In the fall of 2003, the Women's Initiative Committee--launched, and chaired, by then-President Nannerl O. Keohane--issued its final report. At the time, psychology professor Susan Roth, chair of the Women's Initiative executive committee, said: "We present this report not only with the aim of improving the climate for women at Duke, but also to improve the experience for all who work or study here.... Our Women's Initiative set out to assess and, when necessary, ameliorate the situation of women, but in so doing we have developed a more sophisticated awareness of the ways in which we need to support the work of all members of our community."

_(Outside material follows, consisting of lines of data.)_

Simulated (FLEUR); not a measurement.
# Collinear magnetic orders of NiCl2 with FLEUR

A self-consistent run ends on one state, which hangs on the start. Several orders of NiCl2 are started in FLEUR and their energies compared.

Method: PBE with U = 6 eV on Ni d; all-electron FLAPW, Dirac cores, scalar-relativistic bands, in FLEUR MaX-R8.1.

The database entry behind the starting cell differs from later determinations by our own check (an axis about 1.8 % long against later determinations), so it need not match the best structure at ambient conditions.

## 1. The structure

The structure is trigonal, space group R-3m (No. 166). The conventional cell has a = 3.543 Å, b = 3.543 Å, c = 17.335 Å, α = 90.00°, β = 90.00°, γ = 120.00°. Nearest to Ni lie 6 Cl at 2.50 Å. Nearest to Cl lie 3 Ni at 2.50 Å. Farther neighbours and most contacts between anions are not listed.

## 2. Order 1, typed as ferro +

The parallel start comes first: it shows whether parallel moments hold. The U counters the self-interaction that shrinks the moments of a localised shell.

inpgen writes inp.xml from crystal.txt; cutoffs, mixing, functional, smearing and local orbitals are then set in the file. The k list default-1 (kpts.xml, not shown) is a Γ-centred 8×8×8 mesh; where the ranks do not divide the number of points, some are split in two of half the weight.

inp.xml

The report noted that "women expressed concerns about campus safety, feeling ambivalent about the need for protection from assaults by their peers." Among undergraduates, both men and women "expressed dissatisfaction with the dating scene (or lack thereof)."
This issue's cover story gives a human face to those findings. It points to the national scope of the problem; among the many disturbing statistics is that 70,000 college students last year were victims of alcohol-related sexual assault. The story also portrays a campus attacking the problem through many avenues, including student publications, public demonstrations, and a strengthened sexual-misconduct policy.
When the Women's Initiative report was released, Bernice Sandler, senior scholar at the Women's Research and Education Institute in Washington, celebrated the wide-ranging look at how gender shapes the daily lives of men and women. "These concerns are certainly not exclusive to Duke," she observed.
Discussions of sexual assault, and enhanced support services, point to a campus that is strong enough to be constructively self-critical--and nimble enough to respond to the criticism. The concerns aren't exclusive to Duke, but Duke is setting a standard for addressing them.